Interesting People mailing list archives

IP: Re: the Net needs to be public safety friendly, now


From: David Farber <dave () farber net>
Date: Mon, 17 Sep 2001 09:45:32 -0400


Date: Mon, 17 Sep 2001 09:24:51 -0400
To: "Joseph C. Pistritto" <jcp () jcphome com>, farber () cis upenn edu
From: "A. Brinton Cooper" <abc () ieee org>

Certainly the openness of American society provides many opportunistic resources which terrorists can use to attack our citizens and our institutions. These include the Internet, the public switched telephone network, and the public transportation system. Many proposals will be forthcoming this week to deny or make difficult access to such resources. In every case, limited success will be achieved but perhaps at a great loss to the American people.

For example, airport security is less even than is promised, but there is little evidence that anything short of an item-by-item search of every carry-on item and a close, personal search of every passenger would have turned up the apparent weapons used in at least some of the hijackings. Box cutters have a very small metallic blade secured by a small screw (4-40 or 6-32, perhaps). Often, the body is non-metallic. I have two that are plastic. It is widely known that there is a lower bound on the size of an object that a magnetometer can detect. So, better terminal procedures and equipment may not have prevented the tragedy.

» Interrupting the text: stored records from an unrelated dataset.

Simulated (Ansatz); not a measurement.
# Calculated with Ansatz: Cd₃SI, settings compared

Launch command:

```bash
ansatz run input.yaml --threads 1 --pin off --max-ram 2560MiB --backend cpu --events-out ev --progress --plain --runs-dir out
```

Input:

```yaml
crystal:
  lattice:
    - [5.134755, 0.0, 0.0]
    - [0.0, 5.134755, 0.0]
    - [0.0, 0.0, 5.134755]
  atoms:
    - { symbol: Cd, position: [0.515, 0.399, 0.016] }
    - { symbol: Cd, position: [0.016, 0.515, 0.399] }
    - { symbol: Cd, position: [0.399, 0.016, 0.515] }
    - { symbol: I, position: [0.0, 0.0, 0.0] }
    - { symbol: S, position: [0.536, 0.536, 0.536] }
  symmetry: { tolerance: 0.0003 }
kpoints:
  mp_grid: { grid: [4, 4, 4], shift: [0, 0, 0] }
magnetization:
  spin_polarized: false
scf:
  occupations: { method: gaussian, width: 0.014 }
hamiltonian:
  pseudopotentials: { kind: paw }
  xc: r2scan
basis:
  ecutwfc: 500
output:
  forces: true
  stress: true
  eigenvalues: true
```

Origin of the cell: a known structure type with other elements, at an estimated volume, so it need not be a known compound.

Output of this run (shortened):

Similarly, there doesn't seem to be any advantage to be gained by prohibiting the unrestrained, public use of encryption. It is argued that the authorities would be able to detect communications that support planned terrorist activity. Yet, it is widely reported that the U.S. was completely blindsided and had no advance warning of the attack. Were there any traffic, especially with an overseas connection, the NSA should have gotten wind of something. Yet, even though Osama uses a non-secure phone via INMARSAT, nothing about Sep 11 was heard in advance.

Encrypted messages can be sent from pay phones, from stolen (then quickly discarded) cell phones, and from Internet connections in public libraries via portals such as Yahoo. Prohibiting the use of public encryption on the Internet will do little to slow the movement of terrorist traffic.

As heinous as were the multiple attacks on our people and institutions, they also represented an attack on something more fundamental: our life under Constitutional government in the United States of America. Our soldiers (and civil servants) take an oath to uphold and preserve the Constitution of the United States of America -- not the country but its Constitution. Is not the President charged to "preserve, protect, and defend" the Constitution? Many have argued that the right to privacy is absolute, if implied, under the Constitution. If fundamental changes are made to our Constitutionally conferred rights, what will we be protecting?

Finally (for now), let us remember that, until September 11, 2001, the most serious threat posed by eavesdropping on the Internet (and elsewhere) was that done by Government. It was so and could be so again. Restrictions once implemented "...at least for a time..." will be difficult to repeal. If the dictum, "...the pen is mightier than the sword..." means anything, it means that the right to secure, private communications (which are so necessary to protect all our other rights) is at least as fundamental a right as the personal possession of firearms for protection of family and self.